FCC Should State the Obvious: Telephone Service Is Not a Monopoly
Given the rate at which telephone companies are losing customers when they cannot raise prices as a regulatory matter, it is preposterous to continue presuming that they could raise prices as an economic matter.
Today, the United States Telecom Association (USTA) asked the Federal Communications Commission (FCC) to declare that incumbent telephone companies are no longer monopolies. Ten years ago, when most households had “plain old telephone service,” this request would have seemed preposterous. Today, when only one in three homes have a phone line, it is merely stating the obvious: Switched telephone service has no market power at all.
The FCC already knows that plain old telephone service is no longer a “dominant” service (“dominance” is more likely when a service has a market share exceeding 60%). Last year, the FCC’s Technological Advisory Council found that the legacy, circuit switched telephone network “no longer functions as a universal communications infrastructure” and telephone service “does not provide anything close to the services and capabilities” of wired and wireless broadband Internet access services.
The FCC also knows that outdated regulations premised on the historical primacy of telephone networks are discouraging investment in the modern Internet infrastructure that is necessary for the United States to remain competitive in a global economy. To its credit, the FCC has begun “eliminating barriers to the transformation of today’s telephone networks into the all-IP broadband networks of the future.” Based on an idea pioneered by Commissioner Ajit Pai, the FCC recently formed an agency-wide Technology Transitions Task Force to provide recommendations for modernizing our nation’s communications policies.

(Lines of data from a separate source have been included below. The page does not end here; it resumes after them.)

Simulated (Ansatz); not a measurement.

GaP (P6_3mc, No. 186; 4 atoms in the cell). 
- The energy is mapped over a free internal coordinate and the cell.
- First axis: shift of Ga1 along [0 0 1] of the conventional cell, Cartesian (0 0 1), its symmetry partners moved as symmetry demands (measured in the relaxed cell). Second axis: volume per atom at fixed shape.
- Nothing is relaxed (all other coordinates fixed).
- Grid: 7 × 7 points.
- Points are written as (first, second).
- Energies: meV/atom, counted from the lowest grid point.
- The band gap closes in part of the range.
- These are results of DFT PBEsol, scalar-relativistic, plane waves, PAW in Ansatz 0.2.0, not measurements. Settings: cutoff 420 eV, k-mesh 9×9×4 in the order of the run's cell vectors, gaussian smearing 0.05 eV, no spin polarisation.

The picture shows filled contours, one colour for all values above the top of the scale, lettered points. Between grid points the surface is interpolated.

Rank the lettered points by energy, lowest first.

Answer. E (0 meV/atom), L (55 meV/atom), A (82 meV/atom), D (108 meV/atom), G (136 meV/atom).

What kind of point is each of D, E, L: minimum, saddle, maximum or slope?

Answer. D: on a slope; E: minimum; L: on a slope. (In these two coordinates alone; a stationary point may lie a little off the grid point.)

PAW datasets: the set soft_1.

The USTA petition has a very limited scope compared to the TTTF. The petition does not include broadband or “special access” services and does not seek to deregulate telephone service. It asks only that incumbent telephone companies providing plain old telephone service receive regulatory treatment similar to that received by wireless providers, cable operators, and VOIP providers. Today, telephone companies designated as “dominant” are subject to unique regulatory requirements regarding pricing, tariff filings, and market entry and exit that are inapplicable to their competitors.
These unique regulatory requirements are premised on the presumption that telephone companies have “market power” – i.e., that they can raise prices without losing customers to competitors. Telephone companies may have possessed such market power during the Carter Administration when the current regulatory regime was adopted. But today, incumbent telephone companies whose prices are capped by the FCC are losing 10% of their customers to competitive alternatives every year. Given the rate at which telephone companies are losing customers when they cannot raise prices as a regulatory matter, it is preposterous to continue presuming that they could raise prices as an economic matter. It is more realistic to presume that plain old telephone service will lose customers at any price as consumers migrate to services with superior capabilities.
Though the relief sought by USTA is a small step toward regulatory modernization, it is an essential one that the FCC can take immediately under existing precedent. In 1995, the FCC concluded that AT&T should be reclassified as “non-dominant” in the “long distance” market after its share of that market declined from approximately 90% to 60% during the preceding decade. Last October, the FCC eliminated the presumption prohibiting cable operators from entering into exclusive programming arrangements with their affiliates because cable’s share of the video market had dropped from approximately 95% to 57% since the presumption was adopted. It is obvious that switched telephone service – with a national market share that is approximately half that of the long distance and cable services the FCC found lacked market power – should receive similar treatment.
“There is nothing more deceptive than an obvious fact.” It is obvious that switched telephone services are no longer capable of supporting the economic and social goals of our nation. It is also obvious that our future success depends on a rapid transition to an all-Internet infrastructure.
The USTA petition asks the FCC to state the obvious while the FCC’s new Task Force conducts a more holistic review of our nation’s outdated communications policies. Eliminating the presumption that plain old telephone service is “dominant” would promote confidence for private investment in Internet infrastructure and bring us one step closer to realizing the full potential and opportunity of Internet transformation for consumers. That’s progress that benefits everyone.